Jacobs, Vakalisa and Gawe (2011) contend that reflective practice offers the opportunity to renew the teaching practice and to understand the effects of their teaching. It also provides information on how teachers connect with learners meaningfully thus promoting sound teaching and learning practice. Akbari (2007) suggests that reflective practice will make teachers question clichés acquired during formative years and thus, also enable them to develop more informed practice. Yang (2009) indicates that critical reflection does not come naturally to many, therefore appropriate opportunities for reflection should be provided. This suggests that reflectivity is a skill that needs to be acquired by learning and not by automatic occurrence. By adopting reflective practices, the educator imparts inspiration among learners, so as to enable them to practice the same in their profession. Reflection then connects new learning experiences to previous learning and, ideally, results in the transformation of information into meaningful knowledge. “Reflection is seen as a process of reconstructing classroom enactments, including both cognitive and affective dimensions” and “to learn from reflection on experience” (Lowery, 2003, p. 23). This is reflection-on-action (Schon, 1983) or guided reflection and it leads to “greater student achievement and success in the classroom. Benefits from reflective teaching include increases in confidence, autonomy, and self-efficacy for teachers…students benefit by reflecting on their own learning to make sense” (Lowery, 2003, p. 29) of their discipline.

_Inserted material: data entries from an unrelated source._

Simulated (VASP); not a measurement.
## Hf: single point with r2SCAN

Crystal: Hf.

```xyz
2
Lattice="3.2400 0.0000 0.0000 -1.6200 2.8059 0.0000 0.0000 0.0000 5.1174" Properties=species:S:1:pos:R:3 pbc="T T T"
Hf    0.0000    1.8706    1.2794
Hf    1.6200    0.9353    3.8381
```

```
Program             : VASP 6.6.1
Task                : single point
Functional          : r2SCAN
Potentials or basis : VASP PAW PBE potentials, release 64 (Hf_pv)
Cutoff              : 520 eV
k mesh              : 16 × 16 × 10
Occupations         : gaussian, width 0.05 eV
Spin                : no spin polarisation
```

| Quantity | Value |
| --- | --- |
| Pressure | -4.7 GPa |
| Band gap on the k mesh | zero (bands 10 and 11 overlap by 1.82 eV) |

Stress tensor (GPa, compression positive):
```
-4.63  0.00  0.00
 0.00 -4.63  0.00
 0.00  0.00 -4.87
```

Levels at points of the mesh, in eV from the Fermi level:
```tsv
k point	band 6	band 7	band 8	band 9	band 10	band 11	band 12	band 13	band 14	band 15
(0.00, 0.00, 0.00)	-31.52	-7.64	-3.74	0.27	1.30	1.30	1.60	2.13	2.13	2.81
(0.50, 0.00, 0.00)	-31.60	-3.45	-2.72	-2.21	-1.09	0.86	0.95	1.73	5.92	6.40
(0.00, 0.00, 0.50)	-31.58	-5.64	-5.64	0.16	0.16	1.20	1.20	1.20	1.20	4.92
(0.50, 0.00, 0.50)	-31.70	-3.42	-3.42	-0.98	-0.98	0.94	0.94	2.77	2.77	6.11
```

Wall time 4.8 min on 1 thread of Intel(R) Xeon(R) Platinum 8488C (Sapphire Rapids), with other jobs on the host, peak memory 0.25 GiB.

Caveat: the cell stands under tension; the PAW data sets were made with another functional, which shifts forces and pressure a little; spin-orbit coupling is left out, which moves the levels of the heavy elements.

Research has been conducted on reflective teaching as an essential part in teachers’ professional development, (Griffiths 2000; Akbari 2007; Killen 2007; Jacobs, 2011). Little has been done to investigate student reflective experiences. Griffiths (2000) argues that reflection is taken for granted rather than being made explicit. There is an assumption that leaners will automatically reflect on their practices. Adopting a mixed method qualitative approach, the aim of this chapter is to delve on the current scenario of the reflective practices and technology integration in management education. In doing so, this research study hopes to contribute on the discourse on reflective practice and technology integration in management education programme. It also aims at suggesting strategies that could assist management students to become reflective managers.


Literature Review

Teachers have assisted learners to reflect through the use of student journals, individual and group feedback sessions, case analyses, and other activities (Sparks-Langer and Colton, 1991). One example of this is the use of question prompts and teacher affirmations such as “Why do you think that happens?” and “You can learn from what doesn’t work for you.” (Canning, 1991, p. 19).